Always “really driven” and career-oriented, Golden has scaled back her professional ambitions since giving birth to her son Andrew two years ago.
On Feb. 16, 2006, Golden could no longer define herself by her job, her marriage, or her hobbies. She was now a mother, and everything was different.
As Golden’s vision of herself as a full time working mother faded, she wasn’t all that upset about it. She has now found a comfortable balance between work and family life with her part time job as the assistant director of Vanderbilt University’s student conduct office.
“I’m a better mom and a better professional being able to split my time,” Golden said, adding that “there’s never a perfect solution” to the working mother conundrum. And there’s always at least a little guilt whether she’s at home, wondering if she should be working harder towards her career goals, or in the office, yearning to spend more time with Andrew.
Golden said she feels lucky to have the arrangement she does, and emphasized that “a supportive spouse and employer are important for success in this type of situation.” Golden’s husband, Thom, also works at Vanderbilt, as the associate director of undergraduate admissions.
Part-time professional jobs, ideal for working mothers, are still a rarity; when they do exist, they usually do not include any benefits. Additionally, part-time infant daycare, Golden found, is virtually non-existent. So, many women are forced to choose between full-time jobs or full-time motherhood.
But women who have the advantages of a stable family life, a breadwinning husband and reliable child care do have some wiggle room to fit a job into the puzzle of motherhood and family life. Whether full-time professionals, part-time, home-based employees or entrepreneurs, working mothers are finding creative ways to work and raise children.
Bring your baby to work
Unable to secure adequate childcare after maternity leave, and not wanting to quit a job she feels passionate about, Christ the King parishioner Michele Johnson decided to try bringing her infant son to work with her.

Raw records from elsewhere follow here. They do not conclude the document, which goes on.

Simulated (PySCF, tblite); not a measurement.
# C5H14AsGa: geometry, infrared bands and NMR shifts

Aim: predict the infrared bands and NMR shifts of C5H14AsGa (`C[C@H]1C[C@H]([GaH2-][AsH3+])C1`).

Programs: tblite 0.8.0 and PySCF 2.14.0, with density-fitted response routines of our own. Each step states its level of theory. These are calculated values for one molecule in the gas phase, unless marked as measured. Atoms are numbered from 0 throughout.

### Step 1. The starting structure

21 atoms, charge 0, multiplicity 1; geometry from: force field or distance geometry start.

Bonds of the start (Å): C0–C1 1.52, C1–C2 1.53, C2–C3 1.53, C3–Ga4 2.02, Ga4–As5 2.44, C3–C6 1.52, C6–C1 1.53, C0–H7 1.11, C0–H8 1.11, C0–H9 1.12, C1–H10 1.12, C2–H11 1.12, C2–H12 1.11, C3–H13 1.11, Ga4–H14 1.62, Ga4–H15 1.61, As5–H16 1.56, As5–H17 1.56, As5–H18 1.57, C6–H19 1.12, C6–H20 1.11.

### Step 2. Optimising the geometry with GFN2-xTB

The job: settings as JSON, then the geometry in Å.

She quickly mastered the art of multi-tasking, including typing while nursing, and found that the arrangement worked well. So well, in fact, that she did same thing with her next two sons.
Since 2001, the Tennessee Justice Center, where Johnson is the managing attorney, has served as a home away from home for seven babies.
Allowing mothers to bring their babies to work until their first birthday helps ease the transition from full-time mother to full-time worker. “It’s almost impossible to leave your baby at 2 or 3 months old,” the time many mothers must return to work after (an often unpaid) maternity leave, Johnson said.
To those who see bringing a baby to work as unprofessional, Johnson asks, “How many centuries have women done hard work with their babies strapped to their backs?”
Rather than being a nuisance in the office, Johnson found that having babies around “made a difference in office morale.” Young mothers can work and raise children in solidarity with each other, and seasoned mothers in the office can share advice with the new moms.
In a small, close-knit firm like the Tennessee Justice Center, incorporating babies into the rhythm of office life was a natural fit. “This is stressful work,” Johnson said of her job at the non-profit public interest law and advocacy firm that serves the poor. “It’s calming when you hold a baby.”
Even though Johnson has been trying to “evangelize” to other law firms about the benefits of bringing your baby to work healthier babies and lower absenteeism for employees she says the idea hasn’t caught on in Nashville.
Keeping her foot in the door
Rather than bringing babies to work, still a radical idea to many employers, more working mothers are seeking out or working with employers to design jobs that can be done from home. For St. Henry parishioner Susan Booth, working part-time, mostly from home as a business analyst for HCA, has proved a feasible arrangement for raising her three children.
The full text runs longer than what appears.